The URL functions deal with URL manipulation and access. These functions operate in a task-oriented manner. The content and format of the URL that is being used by the function is not verified. Usage of these functions should be tracked by the calling application to ensure that the data is in the format intended. For example, InternetCanonicalizeUrl would convert the unsafe character "%" into the escape sequence "%25" when using no flags. If InternetCanonicalizeUrl is used on the canonicalized URL, the escape sequence "%25" would be converted into the escape sequence "%2525", which would not work properly.

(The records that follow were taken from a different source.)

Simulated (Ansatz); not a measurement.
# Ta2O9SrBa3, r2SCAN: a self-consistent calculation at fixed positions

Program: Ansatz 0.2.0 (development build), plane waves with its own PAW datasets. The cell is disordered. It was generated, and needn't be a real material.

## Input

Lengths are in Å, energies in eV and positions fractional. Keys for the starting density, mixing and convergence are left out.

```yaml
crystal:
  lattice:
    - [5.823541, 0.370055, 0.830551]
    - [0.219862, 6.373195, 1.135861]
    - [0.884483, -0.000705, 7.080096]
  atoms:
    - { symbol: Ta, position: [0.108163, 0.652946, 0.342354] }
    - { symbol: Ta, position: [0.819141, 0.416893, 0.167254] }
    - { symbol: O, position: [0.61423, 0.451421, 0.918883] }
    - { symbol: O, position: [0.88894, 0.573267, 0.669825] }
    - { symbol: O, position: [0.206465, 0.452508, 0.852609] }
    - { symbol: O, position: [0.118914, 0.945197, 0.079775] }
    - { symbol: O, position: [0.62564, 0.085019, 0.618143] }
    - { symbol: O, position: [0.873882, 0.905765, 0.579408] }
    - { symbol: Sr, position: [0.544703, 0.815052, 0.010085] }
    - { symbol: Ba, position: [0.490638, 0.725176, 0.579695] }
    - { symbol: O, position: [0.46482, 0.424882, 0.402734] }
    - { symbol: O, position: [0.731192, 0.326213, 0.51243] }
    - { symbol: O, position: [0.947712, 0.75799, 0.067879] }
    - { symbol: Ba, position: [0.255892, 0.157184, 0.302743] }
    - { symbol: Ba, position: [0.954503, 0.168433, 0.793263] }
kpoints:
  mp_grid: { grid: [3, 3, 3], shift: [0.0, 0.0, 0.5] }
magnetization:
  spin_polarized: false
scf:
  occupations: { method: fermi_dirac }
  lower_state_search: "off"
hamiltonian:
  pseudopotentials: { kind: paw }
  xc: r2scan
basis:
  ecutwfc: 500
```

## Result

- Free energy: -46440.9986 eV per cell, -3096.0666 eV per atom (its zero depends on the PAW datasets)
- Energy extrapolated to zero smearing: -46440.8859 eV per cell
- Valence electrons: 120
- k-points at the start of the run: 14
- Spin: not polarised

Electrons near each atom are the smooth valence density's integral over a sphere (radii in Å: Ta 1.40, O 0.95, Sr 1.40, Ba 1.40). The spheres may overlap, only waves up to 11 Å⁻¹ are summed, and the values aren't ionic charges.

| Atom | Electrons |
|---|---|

| InternetCanonicalizeUrl |
| InternetCombineUrl |
| InternetCrackUrl |
| InternetCreateUrl |
| InternetOpenUrl |
BOOL InternetCanonicalizeUrl(
IN LPCSTR lpszUrl,
OUT LPSTR lpszBuffer,
IN OUT LPDWORD lpdwBufferLength,
IN DWORD dwFlags
);
Canonicalizes a URL, which includes converting unsafe characters and spaces into escape sequences.
| ERROR_BAD_PATHNAME | The URL could not be canonicalized. |
| ERROR_INSUFFICIENT_BUFFER | Canonicalized URL is too large to fit in the buffer provided. The *lpdwBufferLength parameter is set to the size, in bytes, of the buffer required to hold the resultant, canonicalized URL. |
| ERROR_INTERNET_INVALID_URL | The format of the URL is invalid. |
| ERROR_INVALID_PARAMETER | Bad string, buffer, buffer size, or flags parameter. |
| ICU_BROWSER_MODE | Does not encode or decode characters after "#" or "?", and does not remove trailing white space after "?". If this value is not specified, the entire URL is encoded, and trailing white space is removed. |
| ICU_DECODE | Converts all %XX sequences to characters, including escape sequences, before the URL is parsed. |
| ICU_ENCODE_SPACES_ONLY | Encodes spaces only. |
| ICU_NO_ENCODE | Does not convert unsafe characters to escape sequences. |
| ICU_NO_META | Does not remove meta sequences (such as "." and "..") from the URL. |
If no flags are specified (dwFlags = 0), the function converts all unsafe characters and meta sequences (such as \.,\ .., and \...) to escape sequences.
InternetCanonicalizeUrl always encodes by default, even if the ICU_DECODE flag has been specified. To decode without re-encoding, use ICU_DECODE | ICU_NO_ENCODE. If the ICU_DECODE flag is used without ICU_NO_ENCODE, the URL is decoded before being parsed; unsafe characters then are re-encoded after parsing. This function will handle arbitrary protocol schemes, but to do so it must make inferences from the unsafe character set.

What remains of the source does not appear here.